Recipient Biography

Silver Medal- Tom Wallace


 

Tom Wallace (1874-1961) received the Pugsley Silver Medal for his services in saving Cumberland Falls in Eastern Kentucky. He was born in Hurricane, Kentucky and studied at Weaver's Business College in Louisville and at Randolph- Macon College in Ashland, Virginia. In his early years, he worked in Richmond, Virginia, as a bookkeeper, with an ice company in Shelbyville and in a tooth-powder factory in New York City. He conducted a vigorous editorial crusade to save Cumberland Falls from being destroyed by the Samuel Insull electric power company, which proposed to develop the Falls for waterpower. Wallace fight in the Louisiville Times began in 1925, in editorial columns and continued steadily.

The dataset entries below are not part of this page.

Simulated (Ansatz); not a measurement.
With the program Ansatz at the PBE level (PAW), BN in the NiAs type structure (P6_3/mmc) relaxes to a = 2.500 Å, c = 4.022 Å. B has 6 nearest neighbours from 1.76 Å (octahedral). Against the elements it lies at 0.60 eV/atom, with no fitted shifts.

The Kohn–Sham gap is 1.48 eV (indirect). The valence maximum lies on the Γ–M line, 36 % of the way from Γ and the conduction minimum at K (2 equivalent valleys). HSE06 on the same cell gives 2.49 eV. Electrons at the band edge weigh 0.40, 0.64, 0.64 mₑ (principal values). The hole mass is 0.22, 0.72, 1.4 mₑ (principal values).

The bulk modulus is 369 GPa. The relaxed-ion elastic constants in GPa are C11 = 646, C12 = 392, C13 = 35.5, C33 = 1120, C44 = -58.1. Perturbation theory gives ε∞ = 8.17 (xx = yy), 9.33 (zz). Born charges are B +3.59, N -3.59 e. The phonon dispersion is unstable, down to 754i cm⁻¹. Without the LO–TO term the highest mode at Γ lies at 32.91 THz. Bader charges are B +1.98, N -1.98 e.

Wallace's concern for saving the Falls was part of his deeper concern for the land in general. The time will come, if vandalism proceeds, if conservationists are called mere visionary fellows when the hills surrounding Pineville and Harlan on the Cumberland River, those above Irvine and Beattyville and Whitesburg on the Kentucky River those about Pikeville on the Big Sandy, will be debuded and when the hills all over the state, will be bare and bleeding under the pelting of every rain. Wallace served as a director of the Izaak Walton League in 1946 and 1947 vice president of Natural Bridge State Park-board member of Association, executive board member of Mammoth Cave National Park Association.